0

I've wrote a function that is using pyhive to read from Hive. Running it locally it works fine. However when trying to use lambda function I got the error: "Could not start SASL: b'Error in sasl_client_start (-4) SASL(-4): no mechanism available: No worthy mechs found'"

I've tried to use the guidelines in this link: https://github.com/cloudera/impyla/issues/201

However, I wasn't able to use latest command: yum install cyrus-sasl-lib cyrus-sasl-gssapi cyrus-sasl-md5 since the system I was using to build is ubuntu that doesn't support the yum function. Tried to install those packages (using apt-get): sasl2-bin libsasl2-2 libsasl2-dev libsasl2-modules libsasl2-modules-gssapi-mit

like described in: python cannot connect hiveserver2 But still no luck. Any ideas?

Thanks, Nir.

Nir99
  • 185
  • 3
  • 15

1 Answers1

1

You can follow this github issue. I am able to connect Hive server2 with LDAP authentication using the pyhive library in AWS Lambda with Python 2.7. What I have done to make it work is:

  1. Took one EC2 instance or launch container with AMI used in Lambda.
  2. Run the following commands to install the required dependencies

    yum upgrade
    
    yum install gcc
    
    yum install gcc-g++
    
    sudo yum install cyrus-sasl cyrus-sasl-devel cyrus-sasl-ldap #include cyrus-sals dependency for authentication mechanism you are using to connect to hive
    
    pip install six==1.12.0
    
  3. Bundle up the /usr/lib64/sasl2/ to Lambda and set os.environ['SASL_PATH'] = os.path.join(os.getcwd(), /path/to/sasl2. Verify if .so files are presented on os.environ['SASL_PATH'] path.

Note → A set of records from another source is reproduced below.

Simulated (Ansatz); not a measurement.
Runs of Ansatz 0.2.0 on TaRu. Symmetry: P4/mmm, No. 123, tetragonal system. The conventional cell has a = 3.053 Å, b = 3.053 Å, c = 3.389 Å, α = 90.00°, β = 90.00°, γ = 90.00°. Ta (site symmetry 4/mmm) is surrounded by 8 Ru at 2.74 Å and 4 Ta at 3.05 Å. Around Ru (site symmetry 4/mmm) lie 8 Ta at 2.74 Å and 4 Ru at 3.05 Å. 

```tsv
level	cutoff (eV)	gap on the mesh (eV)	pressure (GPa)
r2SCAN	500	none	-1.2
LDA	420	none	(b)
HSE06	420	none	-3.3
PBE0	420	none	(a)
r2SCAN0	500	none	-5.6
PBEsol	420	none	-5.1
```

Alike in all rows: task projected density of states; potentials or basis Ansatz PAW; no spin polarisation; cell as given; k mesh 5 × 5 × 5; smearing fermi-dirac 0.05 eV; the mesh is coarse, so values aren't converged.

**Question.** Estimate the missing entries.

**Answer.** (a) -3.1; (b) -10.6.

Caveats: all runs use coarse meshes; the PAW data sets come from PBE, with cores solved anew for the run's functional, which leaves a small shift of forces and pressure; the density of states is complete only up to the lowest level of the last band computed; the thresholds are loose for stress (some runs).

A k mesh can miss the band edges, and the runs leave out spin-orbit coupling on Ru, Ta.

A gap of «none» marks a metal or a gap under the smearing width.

  4. My Lambda code looks like:

    from pyhive import hive
    import logging
    import os
    os.environ['SASL_PATH'] = os.path.join(os.getcwd(), 'lib/sasl2')
    log = logging.getLogger()
    log.setLevel(logging.INFO)
    log.info('Path: %s',os.environ['SASL_PATH'])
    def lambda_handler(event, context):
        cursor = hive.connect(host='hiveServer2Ip', port=10000, username='userName', auth='LDAP',password='password').cursor()
        SHOW_TABLE_QUERY = "show tables"
        cursor.execute(SHOW_TABLE_QUERY)
        tables = cursor.fetchall()
        log.info('tables: %s', tables)
        log.info('done')
    
David Buck
  • 3,752
  • 35
  • 31
  • 35